An Egyptian court has slapped a Muslim Brotherhood leader with two years behind bars for “insulting the judiciary”, according to Egypt’s official MENA news agency.

Mohamed al-Beltagy, a leading member of Egypt’s banned Muslim Brotherhood group, was convicted Wednesday on charges of “insulting the judiciary” after he smiled "sarcastically" when judges stopped him from questioning former president Hosni Mubarak, who had been giving court testimony.

Under Egyptian law, Wednesday’s court ruling can still be appealed before a higher court within 60 days.

Al-Beltagy managed to ask Mubarak three questions before the court stopped him from asking any more.

Mubarak was in court to offer testimony at the ongoing retrial of his successor, Mohamed Morsi, who faces charges of participating in a mass jailbreak in 2011. 

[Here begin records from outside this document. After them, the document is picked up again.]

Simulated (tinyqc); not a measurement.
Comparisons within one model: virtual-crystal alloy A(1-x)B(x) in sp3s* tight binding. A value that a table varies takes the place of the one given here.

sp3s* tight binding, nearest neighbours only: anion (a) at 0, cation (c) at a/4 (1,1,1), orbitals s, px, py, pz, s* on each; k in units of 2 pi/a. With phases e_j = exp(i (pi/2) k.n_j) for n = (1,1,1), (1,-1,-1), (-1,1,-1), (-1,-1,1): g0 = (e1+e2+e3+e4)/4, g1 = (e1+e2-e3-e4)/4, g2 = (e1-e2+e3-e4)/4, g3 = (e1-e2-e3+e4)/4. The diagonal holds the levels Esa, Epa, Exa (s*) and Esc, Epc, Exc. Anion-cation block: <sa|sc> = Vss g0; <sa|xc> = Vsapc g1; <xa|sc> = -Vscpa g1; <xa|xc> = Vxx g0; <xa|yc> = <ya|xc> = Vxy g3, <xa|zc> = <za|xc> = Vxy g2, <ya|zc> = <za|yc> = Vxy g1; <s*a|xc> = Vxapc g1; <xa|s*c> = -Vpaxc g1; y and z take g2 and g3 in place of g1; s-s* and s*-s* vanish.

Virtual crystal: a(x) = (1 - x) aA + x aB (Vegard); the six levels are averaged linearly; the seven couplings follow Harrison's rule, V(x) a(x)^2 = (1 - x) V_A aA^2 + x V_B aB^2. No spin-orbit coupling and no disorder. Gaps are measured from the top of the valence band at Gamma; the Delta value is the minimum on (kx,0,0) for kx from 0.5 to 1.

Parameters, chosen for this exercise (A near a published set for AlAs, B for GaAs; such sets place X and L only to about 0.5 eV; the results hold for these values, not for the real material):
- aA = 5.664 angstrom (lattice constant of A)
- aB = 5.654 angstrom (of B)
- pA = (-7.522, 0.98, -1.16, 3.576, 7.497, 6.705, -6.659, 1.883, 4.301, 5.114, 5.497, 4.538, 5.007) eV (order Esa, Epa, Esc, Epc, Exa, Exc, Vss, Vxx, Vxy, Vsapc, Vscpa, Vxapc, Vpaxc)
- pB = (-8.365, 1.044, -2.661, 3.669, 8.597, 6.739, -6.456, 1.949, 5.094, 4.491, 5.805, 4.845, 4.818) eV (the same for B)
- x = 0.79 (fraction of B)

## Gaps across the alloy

Al-Beltagy has been convicted in three separate criminal cases (all of which he says are politically motivated), for which he is currently serving a total of 60 years behind bars.

Mohamed Morsi was elected president in 2012, one year after Mubarak stepped down after Egypt’s Jan. 25 popular uprising. 

After a single year in power, however, Morsi was himself ousted in a military coup and slapped with a host of questionable criminal charges. 

Following Morsi’s ouster in mid-2013, the Egyptian authorities launched a relentless crackdown on political dissent, killing hundreds of Morsi’s supporters and throwing thousands behind bars for alleged “acts of violence”.